Amplifier Sag, What Is It?


Well we are not talking about what some of us seasoned veterans see when we look in the mirror or what the ladies detest, we are talking about the sound of an expanding or blooming note on a tube amplifier, on high volume, when attacked hard. This effect is most prevalent in vintage tube amplifiers with rectifier tube power supplies. Often sag is felt more than heard, a guitarist digs into an amp, but it doesn’t really respond crisply; the volume lags and comes up slower than it should. This results in some compression (clean) at the beginning of the note and then the subsequent rise in volume and the loaded power supply catches up.


Sag occurs when there is a sudden drop in power supply voltage due to the sudden increase in current draw resulting from a hard attack on a note. The voltage does quickly recover and in doing so results in a swelling or blooming note. In order for the load on the power supply to be sufficient to produce sag, the amplifier’s volume will need to be set very high.

Before the invention of the solid state diode, amplifiers had vacuum tube rectifiers to convert AC to DC voltage. Vacuum tube rectifiers are not very efficient and do not respond well to a sudden increase in current draw. The effect can be minimized by utilizing a more robust tube rectifier, but the amps of the day were designed as economically as possible, and in addition to this, they were not really designed for the style of playing that resulted in sag, i.e. cranked volume and hard attacks; can you say Rock and Roll?

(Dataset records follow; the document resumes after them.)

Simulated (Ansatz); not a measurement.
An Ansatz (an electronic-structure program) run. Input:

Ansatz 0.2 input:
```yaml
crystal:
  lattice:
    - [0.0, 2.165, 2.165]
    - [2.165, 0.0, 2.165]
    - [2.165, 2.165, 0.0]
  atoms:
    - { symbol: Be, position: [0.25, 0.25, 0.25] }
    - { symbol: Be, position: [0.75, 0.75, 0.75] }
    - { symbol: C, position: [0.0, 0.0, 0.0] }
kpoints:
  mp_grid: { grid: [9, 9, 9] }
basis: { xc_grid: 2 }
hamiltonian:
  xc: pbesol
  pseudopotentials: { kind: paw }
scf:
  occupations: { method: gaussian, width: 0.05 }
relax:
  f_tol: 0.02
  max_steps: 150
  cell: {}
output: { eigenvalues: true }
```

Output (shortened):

Is your amp a single ended amp? If the answer is yes, then sag is not a factor. A single ended amp is a class A amp; this type of amp is drawing maximum current while at idle. Initially, when you strike a note, the voltage and current both drop and the load on the power supply is reduced. In a single ended amplifier there can be no sag; it is not possible. It makes no difference if you have a tube or a solid state rectifier; it is impossible to produce sag. A single ended amp will typically have one power tube—a 6V6, 6L6, or maybe an EL84—and produces 5 to 12 watts.

Is your amp a push-pull amp? If it is over 15 watts and has two of the aforementioned tubes, then it probably is push-pull. Next question is what type of rectifier does it have, solid state? If so, then there should be no sag. If it has a tube rectifier, then yes it probably does produce sag. Examples of vacuum tube rectifiers are 5Y3 and 5U4 types. At idle a push-pull amp is drawing about 70% of maximum current; this is a class AB amplifier, and by far the overwhelming majority of push-pull amps are class AB. With a hard attack and at high volume the power supply voltage will drop slightly (sag) and then catch up producing the swell or blooming note that we discussed earlier.


This is interesting, and there are solid state rectifiers on the market that will plug directly into a tube socket. The thing to remember is the solid state rectifier will have a much higher output voltage than the tube rectifier, and this will change the operating parameters of your amplifier. The result being: higher plate voltages and bias voltages throughout the amp as well as an increase in power dissipation in the power section. This will shorten the life of your power tubes, unless you re-bias the power tubes and lower the current draw to result in the correct power dissipation. Your mileage may vary on this option.


Disclaimer: this is my opinion and others may disagree. With that in mind, I do not believe sag is a desirable aspect of an amplifier for the harp player, and here is why. Harp players strive for a sharp articulate attack on their notes. Our instrument is inherently soft, producing more rounded notes, and to counter this we articulate our notes with syllables like “ta”, “ka”, “tukka” and so on. An amplifier with sag is counter-intuitive to this desire. A good harp amp needs to be punchy, to have drive to cut though a mix, and to be heard by the audience, and an amp with a solid state rectifier is conducive to this goal.